The task force has voted to distinguish between descendants of enslaved people who immigrated to California from other states, and Black people who immigrated from other countries. Its arbitrary classifications are likely to have legal, political and cultural repercussions.
By Eric J. Miller, Special to CalMatters
Eric J. Miller is a professor at the Loyola Marymount University Loyola Law School in Los Angeles, where he is co-director of the Loyola Anti-Racism Center.
The California Reparations Task Force recently determined its criteria for eligibility for reparations to be paid by the state of California. Under its guidelines, only descendants of people enslaved in the United States or freed from enslavement in other countries before 1900 will receive a payment. Task force Chair Kamilah Moore has relied heavily on both the text of Assembly Bill 3121, the statute creating the task force, as well as the testimony of the statute’s sponsor, California Secretary of State Shirley Weber.

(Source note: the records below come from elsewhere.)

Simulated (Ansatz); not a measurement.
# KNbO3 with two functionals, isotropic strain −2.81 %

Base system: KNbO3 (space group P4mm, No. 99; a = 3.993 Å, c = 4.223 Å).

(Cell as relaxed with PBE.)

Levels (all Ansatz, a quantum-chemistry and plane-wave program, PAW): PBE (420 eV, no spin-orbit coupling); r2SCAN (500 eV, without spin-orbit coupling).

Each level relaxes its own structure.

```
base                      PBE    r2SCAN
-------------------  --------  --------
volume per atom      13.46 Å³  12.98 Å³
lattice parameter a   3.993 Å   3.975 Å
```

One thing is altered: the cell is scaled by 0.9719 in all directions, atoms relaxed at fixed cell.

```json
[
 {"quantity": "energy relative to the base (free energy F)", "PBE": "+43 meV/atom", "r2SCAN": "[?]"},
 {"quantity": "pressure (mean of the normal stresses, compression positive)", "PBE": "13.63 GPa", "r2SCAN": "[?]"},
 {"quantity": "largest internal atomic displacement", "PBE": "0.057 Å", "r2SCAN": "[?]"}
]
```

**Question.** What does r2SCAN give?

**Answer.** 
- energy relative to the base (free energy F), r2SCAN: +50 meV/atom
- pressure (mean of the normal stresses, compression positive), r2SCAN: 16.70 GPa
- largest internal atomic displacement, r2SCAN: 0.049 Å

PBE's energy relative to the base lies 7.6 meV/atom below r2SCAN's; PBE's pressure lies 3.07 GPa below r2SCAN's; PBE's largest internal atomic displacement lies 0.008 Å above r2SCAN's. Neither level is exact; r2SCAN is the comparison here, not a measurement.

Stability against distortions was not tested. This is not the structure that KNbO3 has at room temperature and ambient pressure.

Foregrounding descendants of enslaved people for reparations is certainly justified as the task force investigates slavery and its legacy in California. The descendants of enslaved Americans are right to point out that discrimination has always shunted Black people to the back of the line when we have demanded justice.
However, while approximately 2,000 people were enslaved in California — primarily during the Gold Rush period — the number of their descendants in California pales compared to the number of descendants of enslaved people who have immigrated into the state. The vast majority immigrated to California after 1900, during the Great Migration and beyond. The task force has voted, however, to make a distinction between descendants of enslaved people who immigrated to California from other states, and Black people who immigrated from other countries, such as Jamaica or Haiti.
The task force gets around this problem by assessing the legacy of Jim Crow laws, redlining, and unequal education and policing, much of which occurred after 1900. Zoning and redlining are most certainly creatures of the 20th century: In the 1926 case of Village of Euclid v. Ambler Realty Co., the Supreme Court endorsed racially based zoning, which led to the practice of racially restrictive covenants used to exclude Black people from white neighborhoods. Redlining, the practice of denying mortgages to Black folks seeking to live in the suburbs, got underway following World War II. Both practices applied to all Black people, and did not (unlike the task force) discriminate among whether and where their ancestors had been enslaved.
In California’s racial struggles, ugly nativism is nothing new. In the aftermath of the Los Angeles uprising following the murder of Latasha Harlan and the beating of Rodney King, a narrative emerged between Black and immigrant communities over who was more American and so more deserving of state resources: those who had been here the longest, or those who most fit in with the “American Dream.” Rather than addressing the failures of white supremacy in local government and policing that led to these incidents, each community of color pointed the finger at the other. For decades, activists and organizers have worked to overcome these divisions, recognizing our shared interests in opposing racism in California. That divisive narrative is now replaying itself within the Black community, however.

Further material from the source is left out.